East Campus Details Released, Potential Development Partner Chosen

The university announced today that it is partnering with Foulger-Pratt Companies and Argo Investment Company of Rockville, MD to redevelop East Campus. The announcement comes exactly 6 months after dozens of developers packed Ritchie Colosseum to hear about the massive 2 million square foot expansion of campus. FP-Argo is best known for their work on Downtown Silver Spring, which is widely credited with transforming that city’s downtrodden core. In a small press meeting, Interim Vice President for Administrative Affairs Frank Brewer explained to us that the university will be working with FP-Argo over the next 4-8 months to come to specific terms on the proposed 75 year ground lease. When questioned about the selection process Brewer stated that FP-Argo simply had the “most interesting concept”, most attractive combination of uses, and proposed the best financial arrangement.

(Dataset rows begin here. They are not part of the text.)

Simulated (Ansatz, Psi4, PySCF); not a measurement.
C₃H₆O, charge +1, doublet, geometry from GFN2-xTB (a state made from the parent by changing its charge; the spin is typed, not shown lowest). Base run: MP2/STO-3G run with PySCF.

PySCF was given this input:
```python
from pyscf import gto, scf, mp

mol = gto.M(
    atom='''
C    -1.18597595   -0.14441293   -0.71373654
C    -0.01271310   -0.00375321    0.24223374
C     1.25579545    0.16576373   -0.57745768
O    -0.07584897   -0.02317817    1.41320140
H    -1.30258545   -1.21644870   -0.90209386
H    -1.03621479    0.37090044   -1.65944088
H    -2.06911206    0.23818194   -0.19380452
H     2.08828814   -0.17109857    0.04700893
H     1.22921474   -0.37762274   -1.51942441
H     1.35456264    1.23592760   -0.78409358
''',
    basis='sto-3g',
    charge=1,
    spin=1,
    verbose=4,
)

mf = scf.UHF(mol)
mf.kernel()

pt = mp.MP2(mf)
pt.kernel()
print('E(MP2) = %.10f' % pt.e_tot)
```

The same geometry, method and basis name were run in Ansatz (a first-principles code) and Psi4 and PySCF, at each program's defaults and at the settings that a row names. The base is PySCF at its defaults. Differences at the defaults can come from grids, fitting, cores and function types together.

Brewer also oulined a set of preliminary plans (and we emphasize preliminary):

-2300-2400 graduate student beds

-1500 market rate units

-a “large” retail center

-“Class A” office building (10 stories)

-Hotel (10 stories)

-3800 parking spaces

The project is expected to come in two phases with the first being the non-residential portion (2011 build-out) and the second being residential (2015-2016). The residential units are expected to be 4-5 stories and located on present day Old and New Leonardtown. The long time frame is primarily a result of the need to relocate existing facilities on east campus to other areas. The developer has proposed to build a 500 bed dormitory on north campus to replace the lost undergraduate beds (and some). You can be sure we’ll have more on this in the weeks and months to come. Brewer emphasized that East Campus will be a reiterative process with dozens upon dozens of meetings and ample opportunity for public input and stakeholder analysis.

5 thoughts on “East Campus Details Released, Potential Development Partner Chosen”

  1. I live out of state and have not visited Silver Spring but I know one thing based on a few of the photos I have viewed of the development:

    I hope we dont create massive window-less walls with that synthetic stucco crap (Im not a tradesman but I think its called something like “Dryvit” or something to that effect)

    I hope CP creates something that appears to be more organic with a variety of matierals or stays true to the georgian beauty of the campus. Some of the photos on here make me a bit nervous. Sure, I understand the bottom line and the $ ut lets not blow it and create canyons of congestion. I like the diagrams that suggest continuing the McKeldin Mall Willow Walk from the top of the hill at Tawes Plaza all the way down the hill past Admin/Armory, across the route , through east campus, and down to Paint Branch. Now THAT would be cool.

    There is a photo somewhere on RTCP that shows one of the bldgs (Mens Wearhouse and borders I think)with this massive window-less wall up against the road – and a lame attempt to break it up with banners

    Plus, I hope its not all large upscale chains – I hope CP gets a little funky with some true college town establishments (second hand books, internet cafes, coffee houses, vegetarian food, …..a little Berkeley….a hip left alternative to the bland “suburbia-wannabe hip urban” conservative conformity over in MontCo)

  2. We shouldn’t be too hasty to assume any East Campus development will repeat the mistakes of the Silver Spring project which, though still a vast improvement over what preceded it, appears massive, maintains impenetrable super blocks, segregates retail from residential uses, and hosts mostly chain stores.

    The fact that the East Campus development is meant to be mixed-use (residential and commercial space) ensures that it will differ significantly from the Silver Spring project.

    Fortunately, in the months to come the University and the developer will hold public fora to discuss (and hopefully adopt) these design ideas. How often does a public input process for a development project get such thoughtful design advice beyond the usual NIMBY tirade? Rarely, I’m sure, and that’s what Rethink College Park is hoping to change.

    Keep your suggestions coming!

  3. I am with you, Eric and Kevin. We don’t need more chain stores selling pizza.

    President Mote says that he understands the need to develop a vibrant downtown area. On the other hand, the university also sees real estate as a cash cow. I am not sure that campus leaders have the vision to forego monetary benefits if that’s what it takes.

  4. As I’ve stated before, the university basically expects to break even on East Campus. Money makes the world go round and if there is no profit in this project, the developer will feel little need to invest upwards of half a billion dollars into College Park.